AMENDED INVESTMENT ADVISORY AND SERVICE AGREEMENT
AGREEMENT, made as of this 1st day of June, 2004, by and
between FUNDAMENTAL INVESTORS, INC., a Maryland corporation (the "Fund"), and
CAPITAL RESEARCH AND MANAGEMENT COMPANY, a Delaware corporation (the "Adviser").
1. The Fund hereby employs the Adviser to furnish advice to
the Fund with respect to the investment and reinvestment of the assets of the
Fund. The Adviser hereby accepts such employment and agrees to render the
services and to assume the obligations to the extent herein set forth, for the
compensation herein provided. The Adviser shall, for all purposes herein, be
deemed an independent contractor and not an agent of the Fund.
2. The Adviser agrees to provide supervision of the portfolio
of the Fund and to determine what securities or other property shall be
purchased or sold by the Fund, giving due consideration to the policies of the
Fund as expressed in the Fund's Articles of Incorporation, By-Laws, Registration
Statement under the Investment Company Act of 1940 (the "1940 Act"),
Registration Statement under the Securities Act of 1933, and prospectus as in
use from time to time, as well as to the factors affecting the Fund's status as
a regulated investment company under the Internal Revenue Code.

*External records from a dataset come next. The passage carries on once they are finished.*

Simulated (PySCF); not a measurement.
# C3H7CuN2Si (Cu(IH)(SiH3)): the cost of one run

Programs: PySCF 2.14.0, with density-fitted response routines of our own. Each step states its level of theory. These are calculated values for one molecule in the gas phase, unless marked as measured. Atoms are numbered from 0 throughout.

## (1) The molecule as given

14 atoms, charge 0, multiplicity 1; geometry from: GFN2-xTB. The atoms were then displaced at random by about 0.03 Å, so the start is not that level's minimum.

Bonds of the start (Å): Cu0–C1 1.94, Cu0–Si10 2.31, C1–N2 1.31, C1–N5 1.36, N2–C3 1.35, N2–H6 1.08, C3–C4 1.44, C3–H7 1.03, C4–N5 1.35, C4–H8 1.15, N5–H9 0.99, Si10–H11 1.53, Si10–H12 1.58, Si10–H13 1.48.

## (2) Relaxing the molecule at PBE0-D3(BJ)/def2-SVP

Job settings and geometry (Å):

The Adviser shall provide adequate facilities and qualified
personnel for the placement of orders for the purchase, or other acquisition,
and sale, or other disposition, of portfolio securities for the Fund. With
respect to such transactions, the Adviser, subject to such directions as may be
furnished from time to time by the Board of Directors of the Fund, shall
endeavor as the primary objective to obtain the most favorable prices and
executions of orders. Subject to such primary objective, the Adviser may place
orders with brokerage firms which have sold shares of the Fund or which furnish
statistical and other information to the Adviser, taking into account the value
and quality of the brokerage services of such broker-dealers, including the
availability and quality of such statistical and other information. Receipt by
the Adviser of any such statistical and other information and services shall not
be deemed to give rise to any requirement for abatement of the advisory fee
payable pursuant to Section 5.
3. The Adviser shall furnish the services of persons to
perform the executive, administrative, clerical, and bookkeeping functions of
the Fund, including the daily determination of net asset value and offering
price per share. The Adviser shall pay the compensation and travel expenses of
all such persons, and they shall serve without additional compensation from the
Fund. The Adviser shall also, at its expense, provide the Fund with suitable
office space (which may be in the offices of the Adviser); all necessary small
office equipment and utilities; and general purpose accounting forms, supplies,
and postage used at the offices of the Fund.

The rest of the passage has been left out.